To say that Bucknor has made an indelible mark in sports, especially in cricket, would be an understatement. If properly conceptualised, his long list of phenomenal accomplishments on the world stage has placed him head and shoulders above his peers, easily making him Montego Bay's most illustrious son.
Achievements such as being the first man to umpire in 100 test matches, the first and only umpire to officiate in five consecutive ICC Cricket World Cup finals, the first black umpire to do duties in post apartheid South Africa are all larger-than-life accomplishments, which will no doubt remain etched in the pages of history forever.
While Bucknor has been accorded several national and international awards as he meticulously built his awesome reputation as one of the finest, if not the finest, cricket umpire of all time, from a local perspective, I still believe more should be done to immortalise what has been a climb from humble beginnings to undisputed greatness.
As I have stated in previous columns, I believe the unfinished Catherine Hall Stadium, in Montego Bay, should be named the Steve Bucknor Stadium as a tribute to Bucknor and his enviable success. If his accomplishments are measured against some of the people we frequently shower with accolades, especially our politicians, it would be a clear case of 'no comparison'.
Unlike the situation in Trelawny, where there seems to be some reluctance about naming the Trelawny Multi-Purpose Stadium the Usain Bolt Stadium on the grounds that the US$30-million facility is a cricket stadium and Bolt is a track athlete, that scenario could not be advanced in regard to Bucknor and the Catherine Hall Stadium.
While it is in cricket that Bucknor has made his biggest mark, there is not a single event that could be staged at Catherine Hall Stadium that he has not excelled in. As a youngster, he represented Jamaica in football and later on in life, he was a FIFA referee. In addition, he was an exceptional track & field athlete for both Cornwall College and St James.
special heroes' park
Personally, I would like to see a special heroes' park created somewhere here in Montego Bay so that our sporting heroes and other person, who have made the western city proud, can be appropriately honoured. Heroes such Mr Bucknor, Paul 'Tegat' Davis, Theodore 'Tappa' Whitmore and our other stars from the 1998 World Cup in France, should have monuments erected in their honour.

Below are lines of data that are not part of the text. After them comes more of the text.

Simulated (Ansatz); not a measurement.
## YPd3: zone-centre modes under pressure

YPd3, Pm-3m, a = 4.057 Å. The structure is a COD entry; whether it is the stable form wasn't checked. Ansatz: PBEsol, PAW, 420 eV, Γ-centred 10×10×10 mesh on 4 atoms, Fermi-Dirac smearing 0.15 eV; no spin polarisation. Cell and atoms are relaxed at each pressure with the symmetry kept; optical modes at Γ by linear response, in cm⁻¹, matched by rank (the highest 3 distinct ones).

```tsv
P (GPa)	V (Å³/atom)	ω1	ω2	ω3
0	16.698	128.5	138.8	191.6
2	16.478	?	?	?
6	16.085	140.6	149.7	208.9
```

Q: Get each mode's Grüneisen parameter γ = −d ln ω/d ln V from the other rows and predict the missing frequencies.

While I know that the St James Cricket Board, the St James Football Association, the Western Track & Field Association and the Cornwall College Sports Depart-ment are all jockeying to solicit Bucknor's services, I am also hoping that the guidance counselling departments in the various schools across the city will seek to utilise him as an inspirational speaker because he has so much that is positive to share.
At a time when good role models are so hard to find, it would be an absolute disgrace if our schools did not grab the opportunity to use a man like Bucknor, who is living testament of what can be achieved through hard work, discipline, commitment, dignity and ambition.
Much as I am going to miss the stacks of newspapers and samples of foreign money for my paper note collection that I generally get from Bucknor after each of his many trips to faraway places, I want to wish him all the best in his retirement. In biblical reference, I would like to join in the many tributes to him by saying, "well done thou good and faithful servant".